Did you ever have a dream where you woke up at work and everything seemed fine ?

You never hear the Winebox that has your name on it .


Schrõdinger's Winebox:


in a delicate state of unknowing, a state ... to maintain until October if not November.

Inside The Winebox, there is a gallon of Sudsley's 2008 Merlot, in it's handsome waxed-paper container with spout; a mildly tubby 'professor' of something-or-other; a glass tube with a radioactive isotope inside; and a Bose sound system set behind a wire screen and turned to Decibel level 350.

The mildly tubby professor will drink. This is a given. The isotope in the tube may release a particle, which will trigger the Bose system to begin playing all of McCain's speeches at maximum volume inside the Winebox, reducing the mildly tubby professor to more than he usual insensate mass.

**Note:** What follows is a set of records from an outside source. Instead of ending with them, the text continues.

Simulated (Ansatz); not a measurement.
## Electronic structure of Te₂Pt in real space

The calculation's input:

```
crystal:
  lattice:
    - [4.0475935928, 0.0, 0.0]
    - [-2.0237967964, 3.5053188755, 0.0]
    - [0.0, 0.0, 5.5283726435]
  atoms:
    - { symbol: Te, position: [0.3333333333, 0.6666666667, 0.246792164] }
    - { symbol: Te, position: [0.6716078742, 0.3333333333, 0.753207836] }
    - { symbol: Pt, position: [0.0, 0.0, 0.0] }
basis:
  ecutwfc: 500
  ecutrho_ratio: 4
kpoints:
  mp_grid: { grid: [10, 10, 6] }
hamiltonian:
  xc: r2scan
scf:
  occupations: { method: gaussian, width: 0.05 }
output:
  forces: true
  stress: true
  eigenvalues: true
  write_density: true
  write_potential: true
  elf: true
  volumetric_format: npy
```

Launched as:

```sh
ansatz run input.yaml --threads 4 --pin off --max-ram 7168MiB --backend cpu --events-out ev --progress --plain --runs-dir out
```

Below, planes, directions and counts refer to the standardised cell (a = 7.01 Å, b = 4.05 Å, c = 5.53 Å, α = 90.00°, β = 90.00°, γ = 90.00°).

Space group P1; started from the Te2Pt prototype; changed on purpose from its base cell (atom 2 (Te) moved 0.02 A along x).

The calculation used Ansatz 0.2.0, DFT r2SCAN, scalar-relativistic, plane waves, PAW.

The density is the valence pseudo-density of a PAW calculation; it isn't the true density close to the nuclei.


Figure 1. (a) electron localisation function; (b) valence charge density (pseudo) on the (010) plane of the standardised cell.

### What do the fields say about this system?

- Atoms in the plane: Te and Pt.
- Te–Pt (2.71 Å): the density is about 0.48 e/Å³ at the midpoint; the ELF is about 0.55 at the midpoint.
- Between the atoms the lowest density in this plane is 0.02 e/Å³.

Or, it might not not. One never knows until the Winebox is opened. This is called the Valenti Uncertainty Principle, or Boob's Law.

There is a prayer that is known in both song and divine entreaty , "Thank God the winebox can't talk"

Althouse is continuing proof that John Stuart Mill was way too generous.

delicate state of unknowing

Come on. She read that on a box of cereal...she's not that literate!

Schrõdinger's Puffed Cereal (Shot From Cyclotrons!): The only one whose true form is not revealed until you open the box.